Rapid Reaction: March New Home Sales
March new home sales rose 4 percent from February and 8.8 percent from a year ago, to 694,000 units (SAAR), according to the U.S. Census Bureau. Data from the prior three months was also revised up by a combined 152,000 units.
- March new home sales rose 4 percent from February and 8.8 percent from a year ago, to 694,000 units (SAAR), according to the U.S. Census Bureau. Data from the prior three months was also revised up by a combined 152,000 units.
- For the second month in a row and the first time since spring 2009, new home inventory exceeded the 300,000 threshold (301,000 in March).
- The median sales price of new houses sold in March 2018 was $337,200, up 4.8 percent from a year ago.

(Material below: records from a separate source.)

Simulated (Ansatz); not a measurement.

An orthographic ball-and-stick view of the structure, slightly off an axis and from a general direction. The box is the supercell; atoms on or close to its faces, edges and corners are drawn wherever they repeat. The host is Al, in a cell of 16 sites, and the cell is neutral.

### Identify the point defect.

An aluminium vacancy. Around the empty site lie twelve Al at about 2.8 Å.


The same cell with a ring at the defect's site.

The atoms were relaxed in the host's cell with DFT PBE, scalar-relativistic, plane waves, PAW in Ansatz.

Given recent strength in both new home permits and starts, it was only a matter of time before sales of new homes themselves perked back up. And revisions to prior months’ data which initially showed disappointing drops now reveals that the start to 2018 may not have been so bad after all. Combined with yesterday’s decent existing home sales data, today’s report gives the housing market a much-welcome double whammy of good news, especially on the inventory front. Inventory of existing homes has risen in each of the past three months, the first such streak since early 2015, and new home inventory has now been above the 300,000 threshold for two straight months – the first time in almost a decade. In a market starving for inventory of all kinds, builders are finally putting the old adage of ‘if you build it, they will come’ to the test. But despite these green shoots, builders still face a number of headwinds pushing against the delivery of more-affordable new homes in particular. Rising materials and labor costs are weighing heavily, forcing builders to deliver homes at a price point that may be beyond the reach of many first-time and middle-income buyers. Builders are proving they can build a certain kind of home, but whether enough buyers can afford to come forward for them in meaningful numbers is an open question.